I am reading Oksendal's SDE book on the strong Markov property for Ito diffusions. There is a step in the proof that I cannot follow. Here is some notation:
$\mathcal{F}_t$ is the sigma-field generated by the Brownian motion $B_r, r \le t$. $E^{x}[\cdot]$ denotes the expected value assuming that the diffusion process $X_t$ satisfies $X_0=x$.

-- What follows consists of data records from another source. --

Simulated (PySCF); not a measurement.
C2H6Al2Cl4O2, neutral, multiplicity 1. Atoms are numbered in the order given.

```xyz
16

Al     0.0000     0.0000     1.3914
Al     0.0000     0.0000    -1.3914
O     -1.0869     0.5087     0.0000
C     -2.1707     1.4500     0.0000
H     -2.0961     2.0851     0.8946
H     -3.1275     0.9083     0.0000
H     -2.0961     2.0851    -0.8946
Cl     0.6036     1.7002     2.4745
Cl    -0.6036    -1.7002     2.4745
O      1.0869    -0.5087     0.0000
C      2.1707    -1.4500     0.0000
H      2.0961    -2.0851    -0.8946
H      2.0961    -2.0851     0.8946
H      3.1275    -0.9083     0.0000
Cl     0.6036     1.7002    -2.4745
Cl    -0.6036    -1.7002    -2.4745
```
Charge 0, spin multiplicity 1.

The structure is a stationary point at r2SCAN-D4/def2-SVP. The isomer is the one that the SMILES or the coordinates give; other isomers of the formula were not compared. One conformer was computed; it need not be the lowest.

Let $f_1,f_2$ be bounded Borel functions and $\tau$ be a $\mathcal{F}_t$-stopping time. Let $0 \le h_1 \le h_2$.
Then $E^{x}[f_1(X_{\tau + h_1}) f_2(X_{\tau+h_2}) \, | \, \mathcal{F}_{\tau}] = E^{X_{\tau}}[f_1(X_{h_1}) f_2(X_{h_2})]$.
The last line of the proof goes as follows: $E^{X_{\tau}}[f_1(X_{h_1}) E^{x}[f_2(X_{h_2}) \, | \, \mathcal{F}_{h_1}]] = E^{X_{\tau}}[f_1(X_{h_1}) f_2(X_{h_2})]$.
My question is: it seems that the proof is saying that $ E^{x}[f_2(X_{h_2}) \, | \, \mathcal{F}_{h_1}] = f_2(X_{h_2})$. This can happen if $X_{h_2}$ is $\mathcal{F}_{h_1}$ measurable which I don't understand since $h_2 \ge h_1$. Am I missing something? I would appreciate some clarification.
Note that $E^x[f_2(X_{h_2}) \, |\, \mathcal{F}_{h_1}]$ does not depend on $x$. This is apparent from the previous line of Øksendal's derivations or, equivalently, from the ordinary Markov property. (It equals $E^{X_{h_1}}[f_2(X_{h_2-h_1})]$, where $E^y[f_2(X_{h_2-h_1})] = E[f_2(X^y_{h_2-h_1})]$.)
Thus for any $z\in\mathbb{R}$, we find that \begin{align*} E^z\!\left[f_1(X_{h_1})E^x[f_2(X_{h_2}) \, |\, \mathcal{F}_{h_1}]\right] &= E^z\!\left[f_1(X_{h_1})E^z[f_2(X_{h_2}) \, |\, \mathcal{F}_{h_1}]\right] \\ &= E^z\!\left[E^z[f_1(X_{h_1})f_2(X_{h_2}) \, | \, \mathcal{F}_{h_1}]\right] = E^z[f_1(X_{h_1})f_2(X_{h_2})], \end{align*} where the last equation follows from the law of iterated expectations. Consequently, $$ E^{X_{\tau}}\!\left[f_1(X_{h_1})E^x[f_2(X_{h_2}) \, |\, \mathcal{F}_{h_1}]\right] = E^{X_{\tau}}[f_1(X_{h_1})f_2(X_{h_2})], $$ as desired.
I am very happy about your question; it might at first seem to simply be resolved by the law of iterated expectations, but as my answer attempts to highlight, there is a bit more to it. (Good understanding of the ordinary Markov property is a must.)